Enjoy your Kindle and all the great books you can find to read on it.

DL

In reply to an earlier post on Jan 12, 2013 10:56:16 AM PST
flipoid says:
No one ever said you had to be "happy to pay what's called for." It is a choice--if the book is too expensive for you, don't buy it. But if the publishers find that their ebooks sell at current prices, they are not likely to lower the price.

In reply to an earlier post on Jan 12, 2013 11:29:24 AM PST
Beth Sexton says:
Lou, you might find the Department of Justice filing informative.

http://www.scribd.com/doc/88889123/Justice-Department-s-Antitrust-Lawsuit-Against-Apple-Publishers-over-E-books

If you do not want to read all 36 pages you can skip to page 8.

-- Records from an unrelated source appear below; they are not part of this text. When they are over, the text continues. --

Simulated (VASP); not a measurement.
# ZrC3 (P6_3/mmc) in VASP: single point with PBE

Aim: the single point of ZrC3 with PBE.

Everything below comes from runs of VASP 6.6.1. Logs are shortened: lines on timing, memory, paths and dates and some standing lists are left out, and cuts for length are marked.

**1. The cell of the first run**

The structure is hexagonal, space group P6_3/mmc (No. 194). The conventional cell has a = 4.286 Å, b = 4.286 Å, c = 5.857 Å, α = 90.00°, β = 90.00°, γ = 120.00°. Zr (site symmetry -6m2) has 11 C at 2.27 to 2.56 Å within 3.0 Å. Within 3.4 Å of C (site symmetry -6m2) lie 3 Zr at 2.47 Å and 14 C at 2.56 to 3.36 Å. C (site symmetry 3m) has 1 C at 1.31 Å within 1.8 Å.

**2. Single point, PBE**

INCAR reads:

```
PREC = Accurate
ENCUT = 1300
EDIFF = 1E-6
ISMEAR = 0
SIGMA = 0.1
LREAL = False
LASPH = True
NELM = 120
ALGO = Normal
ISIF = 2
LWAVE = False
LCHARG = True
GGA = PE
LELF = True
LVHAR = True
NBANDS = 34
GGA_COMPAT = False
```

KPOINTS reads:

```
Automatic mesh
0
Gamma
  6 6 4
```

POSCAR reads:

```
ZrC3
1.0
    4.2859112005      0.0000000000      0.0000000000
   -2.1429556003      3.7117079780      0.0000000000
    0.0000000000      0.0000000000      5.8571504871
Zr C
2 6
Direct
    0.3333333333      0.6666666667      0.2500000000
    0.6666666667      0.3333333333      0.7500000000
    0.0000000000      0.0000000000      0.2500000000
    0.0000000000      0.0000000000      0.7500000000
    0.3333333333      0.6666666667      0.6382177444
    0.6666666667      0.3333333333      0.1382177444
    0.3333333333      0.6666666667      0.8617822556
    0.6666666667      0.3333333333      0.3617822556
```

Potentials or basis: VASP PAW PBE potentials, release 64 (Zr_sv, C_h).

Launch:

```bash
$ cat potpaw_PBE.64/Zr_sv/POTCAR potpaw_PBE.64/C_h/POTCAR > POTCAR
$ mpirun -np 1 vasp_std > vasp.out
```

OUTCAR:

"25. E-book publishers avoid some of the expenses incurred in producing and distributing print books, including most manufacturing expenses, warehousing expenses, distribution expenses, and costs of dealing with unsold stock."

and page 9.

"30. When Amazon launched its Kindle device, it offered newly released and bestselling e-books to consumers for $9.99. At that time, Publisher Defendants routinely wholesaled those e-books for about that same price, which typically was less than the wholesale price of the hardcover versions of the same titles, reflecting publisher cost savings associated with the electronic format."

***

A brief background.

In response to concerns of traditional booksellers that e-books were eroding the sales of hardback books the publishers used two tactics.

1. In 2009 the publishers tried delaying the release of the e-book version of bestsellers.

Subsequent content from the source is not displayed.